15 September 2010

Limited data retention through selective data degradation

The social web can only thrive if its participants are willing to share personal data, data about themselves, with each other. So, you have an account with some social network (Twitter, del.ico.us, LinkedIn, etc) in order to allow others to read your Tweets, peruse your presentations or, quite generally, find out who you are and what you do. With the advent of the semantic web, of systems that can make inferences on the basis of the data that are fed to them, this is all the more true. Individual users profit from the services that the web offers to them, often for free; the service providers profit, mainly from the advertisements that accompany their services. Although there are other business models, this is the prevailing one, it seems.

So far so good then. But what if service providers sell the data they have acquired in the course of their business to other providers; or worse even, what if these data end up in the hand of others because of clumsiness (a stolen USB stick, a lost laptop) or criminal intent (hacking servers, bribing personel)? Admittedly, you may decide to shut down your Facebook account or give up Twittering, but this freedom of choice is absent for many services. What about your loyalty card with your favourite grocery store, which not only registers your purchasing behaviour but also gives you access to sizeable discounts; or your public transportation travel pass, a system recently introduced in The Netherlands, which allows you to travel throughout the country with one card but registers routes and start and end times in its database; or a road use system installed in your car which helps prevent traffic congestions but does so by logging your car's GPS track data in its central database? In each of these examples - and many more can easily be given - data about a person are logged into a database and it is not transparent to the data providing individual what the associated privacy risks are.
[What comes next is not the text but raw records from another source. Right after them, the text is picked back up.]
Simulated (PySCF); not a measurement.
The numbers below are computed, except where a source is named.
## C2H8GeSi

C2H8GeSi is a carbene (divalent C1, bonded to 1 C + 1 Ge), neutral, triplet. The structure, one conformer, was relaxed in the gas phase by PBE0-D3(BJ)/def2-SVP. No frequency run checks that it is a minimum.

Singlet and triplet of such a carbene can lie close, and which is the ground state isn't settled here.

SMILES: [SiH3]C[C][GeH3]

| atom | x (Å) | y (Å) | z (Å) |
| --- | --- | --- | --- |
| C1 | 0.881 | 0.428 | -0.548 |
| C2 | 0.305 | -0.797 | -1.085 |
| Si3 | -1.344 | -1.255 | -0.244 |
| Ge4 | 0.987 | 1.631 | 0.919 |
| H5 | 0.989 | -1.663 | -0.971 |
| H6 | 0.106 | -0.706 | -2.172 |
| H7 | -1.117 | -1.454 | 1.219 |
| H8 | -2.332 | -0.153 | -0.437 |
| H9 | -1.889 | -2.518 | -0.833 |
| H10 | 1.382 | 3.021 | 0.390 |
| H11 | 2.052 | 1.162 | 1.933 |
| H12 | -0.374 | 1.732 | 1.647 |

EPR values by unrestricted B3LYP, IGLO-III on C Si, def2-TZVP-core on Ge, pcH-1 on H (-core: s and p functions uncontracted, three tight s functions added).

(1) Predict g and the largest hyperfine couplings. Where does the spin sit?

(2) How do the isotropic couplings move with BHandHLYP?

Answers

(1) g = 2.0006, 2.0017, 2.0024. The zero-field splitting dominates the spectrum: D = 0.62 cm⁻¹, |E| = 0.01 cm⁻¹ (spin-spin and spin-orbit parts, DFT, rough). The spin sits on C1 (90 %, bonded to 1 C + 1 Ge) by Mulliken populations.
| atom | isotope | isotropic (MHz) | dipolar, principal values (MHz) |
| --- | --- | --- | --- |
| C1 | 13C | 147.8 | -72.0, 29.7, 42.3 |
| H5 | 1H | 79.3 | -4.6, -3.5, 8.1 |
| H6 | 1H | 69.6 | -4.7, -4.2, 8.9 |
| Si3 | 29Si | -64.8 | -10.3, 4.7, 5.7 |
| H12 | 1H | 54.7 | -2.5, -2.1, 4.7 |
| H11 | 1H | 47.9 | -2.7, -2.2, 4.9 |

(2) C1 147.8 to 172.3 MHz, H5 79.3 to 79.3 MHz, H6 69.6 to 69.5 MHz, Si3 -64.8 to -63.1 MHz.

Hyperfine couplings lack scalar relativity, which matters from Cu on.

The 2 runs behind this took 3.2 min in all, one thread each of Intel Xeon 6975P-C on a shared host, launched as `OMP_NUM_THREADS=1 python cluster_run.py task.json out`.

In 1981 the states that jointly form the European Council signed a ‘Convention for the Protection of Individuals with regard to Automatic Processing of Personal Data’. Among other things, it stipulates that no more data may be stored than needed for a particular, identified purpose, and that those data may not be kept for longer than strictly needed. The lack of transparency compels the individual to simply trust the database manager to abide by these rules. Experience teaches us that often this trust is misguided, even if we ignore cases of intentional theft and accidental loss of data. The issue of whom to trust with what data is a complex one. It touches upon the closely related questions of what data to collect and whom to allow to access them. The other day, I read a PhD thesis that sheds an interesting light on the first one of these questions (Harold J.W. van Heerde (2010) Privacy-aware data management by means of data degradation; making private data less sensitive over time. Universiteit Twente).

Ignoring for now the possibility to grant differential access rights, someone can decide to make her particular personal data available or decide not to do so. A LinkedIn profile may contain a photo but need not. Something similar goes for the data that are collected through someone's public transport travel pass. If one uses the pass, route and time data will be collected and stored. Could a user still decide to remove or replace her photo, the storage of travel data is fully beyond her control. The point to note here is that the decisions are all-or-none decisions. Someone’s photo is there or it isn’t, travel data or logged or aren’t. There is no middle ground. Van Heerde shows that a sensible middle ground does exist. He introduces a limited retention principle, meaning that data degrade over time. So, the public transportation database may remain fully intact for a month to allow sending out bills. The data may subsequently be degraded to the level of the route and day of the week someone has travelled to allow sending out special offers. This level of detail is maintained, say, for a year. After one year only the cumulative frequency of use or routes per day of the week, decoupled from the individual, are still available. This still allows the statistical analysis of travel data, for planning purposes for instance. Data degradation allows for a more subtle marriage of the interests of the individual (new, better, cheaper services) with those of the service provider (a more efficient and effective business). Of course, there are all sorts of theoretical and practical problems to be dealt with. Van Heerde discusses many of them, he also suggests how to solve them. For me, the importance of his contribution is his description of how one may come one step closer to heeding the European Council's admonition only to store just enough data for just long enough. This is in the interest of both web service users (aren't we all) and web service providers.